To account for the continuous action space I have decided to implement the *Deep Deterministic Policy Gradient* [Silver et. al, 2015] algorithm. Having only solved easier tasks before, I quickly realized that especially the initial exploration phase isn’t as straightforward as initially assumed. To rule out any other pitfalls, I’ve further tested some components in isolation which was made possible by artificially generating data.

Subsequently it came to my mind that drafting up an article about this analysis might be compelling as well. This article revolves around a mechanism that learns polar coordinates of one point relative to some other (fixed) point.

The code is, as always, available on GitHub and requires *Python* 3.7 as well as *PyTorch* 1.0. Furthermore, the code can easily be run on older systems.

_{Title photo by Annie Spratt on Unsplash}

*Figure: An overlay of two examples*

# Problem definition

The network is given an image of some pre-defined resolution $S \times S$ that contains two points. The former point (i.e. the *origin*) is always located in the center while the latter point’s polar coordinate is governed by the random vector $[R, \Phi]$ where $R\ \sim\ \mathcal{U}(0, 1)$ and resp. $\Phi\ \sim\ \mathcal{U}(-\pi, +\pi)$. The ultimate goal is to predict these polar coordinates with respect to the origin.

The angles $\Phi$ are naturally defined on the interval $(-\pi, +\pi)$ while the radii range from 0 to 1 where 1 corresponds to the maximum radius $\frac{S}{2}$.

As the network is fed with artificial data we abstain from any attempts of measuring generalization (e.g. by defining a proper data split).

In the remainder of the article $[r, \phi]$ will denote a realization of the bivariate random variable $[R, \Phi]$.

**Side note:** *It should be pointed out that by defining $R$ to be $R\ \sim\ \mathcal{U}(0, 1)$ resp. $\Phi$ to be $\Phi\ \sim\ \mathcal{U}(-\pi, +\pi)$ and taking $[X, Y] = R\ [\cos(\Phi), \sin(\Phi)]$ we do not get a circular uniform distribution on the unit disk. Applying the transformation $[X, Y] = \sqrt{R} [\cos(\Phi), \sin(\Phi)]$ would yield, however, exactly said distribution. Yet we abstain from using it for the sake of simplicity as the distribution of $R$ makes our analyses easier than those with regard to $\sqrt{R}$.*

# Network architecture

The network’s architecture consists of two kinds of blocks:

*CNN-IN*:- CNN: A conventional CNN layer [Yann LeCun et al., 1998]
- IN: Instance Normalization [Ulyanov et al., 2016]

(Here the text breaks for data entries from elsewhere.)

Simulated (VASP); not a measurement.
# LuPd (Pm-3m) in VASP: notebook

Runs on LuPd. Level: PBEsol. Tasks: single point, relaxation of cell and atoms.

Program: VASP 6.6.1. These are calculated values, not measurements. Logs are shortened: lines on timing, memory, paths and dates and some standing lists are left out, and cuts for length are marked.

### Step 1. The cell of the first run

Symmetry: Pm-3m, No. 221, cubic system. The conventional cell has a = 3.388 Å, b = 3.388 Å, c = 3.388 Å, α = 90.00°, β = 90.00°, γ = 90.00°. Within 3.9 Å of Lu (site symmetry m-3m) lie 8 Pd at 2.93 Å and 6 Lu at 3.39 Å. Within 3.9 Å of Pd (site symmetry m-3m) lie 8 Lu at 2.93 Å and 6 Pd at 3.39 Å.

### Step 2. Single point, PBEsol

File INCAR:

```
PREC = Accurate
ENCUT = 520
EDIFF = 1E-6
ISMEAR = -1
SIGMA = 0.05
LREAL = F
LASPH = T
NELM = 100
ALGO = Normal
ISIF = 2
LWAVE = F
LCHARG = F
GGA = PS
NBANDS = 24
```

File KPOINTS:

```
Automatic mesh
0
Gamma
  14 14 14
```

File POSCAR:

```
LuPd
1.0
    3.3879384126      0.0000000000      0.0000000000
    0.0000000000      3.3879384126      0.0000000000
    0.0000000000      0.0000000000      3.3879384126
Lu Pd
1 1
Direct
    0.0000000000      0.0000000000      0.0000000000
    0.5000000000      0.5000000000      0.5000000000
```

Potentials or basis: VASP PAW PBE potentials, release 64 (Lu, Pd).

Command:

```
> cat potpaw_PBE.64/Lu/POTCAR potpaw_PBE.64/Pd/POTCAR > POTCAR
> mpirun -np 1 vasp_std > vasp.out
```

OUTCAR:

*FC-BN*:- FC: Fully connected (
*aka*dense) layer - BN: Batch Normalization [Ioffe & Szegedy, 2015]

- FC: Fully connected (

**Side note:** I kept the configuration of the network as flexible as possible. In this fashion, it is possible to specify the amount of blocks (per block class) and other parameters (e.g. strides or kernel sizes).
Judging by the complexity of the problem, it should however be enough to keep the configuration as it is.

## Representation of outputs

To get a meaningful output the network needs to be able to “reach” any value that comes from the ground truth. As the angles are defined over $(-\pi, +\pi)$ and the radii over $(0, 1)$, we can leverage some bounded activation function and a linear transformation thereof.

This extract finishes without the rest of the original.